Poll an HTTP(S) URL or TCP address until it responds, then continue.

- type: Wait
  url: http://localhost:8080/health  # or TCP: localhost:5432
  timeout: 60s                       # optional, default: 30s
Template

Render a file by substituting $VAR and ${VAR} references with environment variable values.

- type: Template
  src: ./config/app.env.template
  dest: ~/.config/myapp/app.env
Group

Execute a named task group defined in the profile's task_groups. Supports optional parallel and retry modifiers.

- type: Group
  ref: verify-services
  parallel: true   # optional: run all tasks in the group concurrently
  attempts: 3      # optional: retry the group on failure
  delay: 5s        # optional: delay between retries (default: 1s)
Git

Perform a git operation in a repository directory.

- type: Git
  op: pull          # pull, checkout, fetch, reset
  branch: main      # required for checkout; optional for pull, fetch, reset
  path: ~/Developer/myrepo  # optional, defaults to current directory
Print

Print a formatted message to stdout. Useful for labelling steps in long task sequences.

- type: Print
  message: "Deploying $APP_VERSION to production..."
  color: yellow    # optional: red, green, yellow, blue, cyan, white
  literal: false   # optional: skip env var expansion
Prompt

Ask the user for input and store the result in an environment variable for use by downstream tasks.

- type: Prompt
  var: TARGET_ENV
  message: "Which environment? (dev/staging/prod)"
  default: dev     # optional: used when user presses enter with no input
Confirm

Pause and require explicit confirmation (y or yes) before continuing. Useful before destructive operations.

- type: Confirm
  message: "This will reset the production database. Continue?"

Commands Configuration

Custom commands are defined in the commands array of a profile or repository raid.yaml. They become first-class raid <name> subcommands at runtime.

commands:
  - name: deploy
    usage: "Build and deploy all services"   # shown in raid --help
    tasks:
      - type: Confirm
        message: "Deploy to production?"
      - type: Shell
        cmd: make deploy
    out:                   # optional β€” defaults to full stdout+stderr when omitted
      stdout: true
      stderr: false
      file: $DEPLOY_LOG    # also write all output here; supports $VAR expansion

name (required) β€” the subcommand name; e.g. name: deploy is invoked as raid deploy. Cannot shadow built-in names (profile, install, env).

usage (optional) β€” short description shown next to the command in raid --help.

tasks (required) β€” the task sequence to run. All standard task types are supported.

out (optional) β€” controls output handling. When omitted, stdout and stderr behave normally. When present:

  • stdout β€” show task stdout (default: true when out is omitted; set explicitly when using out)
  • stderr β€” show task stderr (default: true when out is omitted; set explicitly when using out)
  • file β€” additionally write all output to this path; supports $VAR expansion

Priority β€” when a profile and one of its repositories define a command with the same name, the profile's definition wins.


Best Practices

Commit raid.yaml to each repo. This is how setup knowledge gets shared β€” anyone with raid can run raid install and get a working environment without reading a wiki.
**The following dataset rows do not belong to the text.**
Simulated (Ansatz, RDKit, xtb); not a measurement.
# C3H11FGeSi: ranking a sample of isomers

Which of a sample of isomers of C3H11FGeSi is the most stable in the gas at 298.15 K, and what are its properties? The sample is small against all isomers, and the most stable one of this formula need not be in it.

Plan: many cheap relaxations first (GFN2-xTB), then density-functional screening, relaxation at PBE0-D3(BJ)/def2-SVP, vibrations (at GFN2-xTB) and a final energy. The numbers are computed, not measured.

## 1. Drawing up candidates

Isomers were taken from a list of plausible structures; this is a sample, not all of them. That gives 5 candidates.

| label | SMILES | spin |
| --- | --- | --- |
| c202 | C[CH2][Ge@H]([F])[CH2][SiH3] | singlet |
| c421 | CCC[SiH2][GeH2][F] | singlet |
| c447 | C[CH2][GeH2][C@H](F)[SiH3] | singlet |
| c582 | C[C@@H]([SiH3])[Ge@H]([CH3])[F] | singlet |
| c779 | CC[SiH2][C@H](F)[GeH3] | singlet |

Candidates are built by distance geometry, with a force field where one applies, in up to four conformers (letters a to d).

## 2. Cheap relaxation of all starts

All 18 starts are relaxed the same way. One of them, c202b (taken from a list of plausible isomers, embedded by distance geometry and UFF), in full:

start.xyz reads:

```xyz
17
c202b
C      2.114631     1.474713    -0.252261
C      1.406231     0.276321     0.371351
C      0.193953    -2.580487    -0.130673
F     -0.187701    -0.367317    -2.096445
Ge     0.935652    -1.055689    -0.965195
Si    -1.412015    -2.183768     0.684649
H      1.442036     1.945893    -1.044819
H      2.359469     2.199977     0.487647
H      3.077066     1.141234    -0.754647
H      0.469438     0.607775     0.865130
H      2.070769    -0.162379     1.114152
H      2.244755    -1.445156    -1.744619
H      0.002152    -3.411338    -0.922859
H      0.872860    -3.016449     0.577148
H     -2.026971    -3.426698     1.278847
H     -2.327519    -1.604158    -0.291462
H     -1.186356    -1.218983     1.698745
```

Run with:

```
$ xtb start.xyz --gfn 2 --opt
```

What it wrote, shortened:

Use commands to codify team workflows. Repeated operational tasks β€” patching, proxying, deploying, verifying β€” belong in commands, not in Slack messages or shared scripts. Anyone on the team can run raid deploy without knowing the steps. Use groups for reusable internal sequences that commands and other tasks compose from.

Gate destructive steps with Confirm. Any task sequence that resets data, force-pushes, or modifies production should begin with a Confirm task to prevent accidental runs.

Use Print to structure long sequences. Clear section headers make install and deploy output readable at a glance, especially for new team members.

Keep profiles in a dotfiles repo. Profile files reference your repos and environments. Storing them in a private dotfiles repo keeps them version-controlled and accessible across machines.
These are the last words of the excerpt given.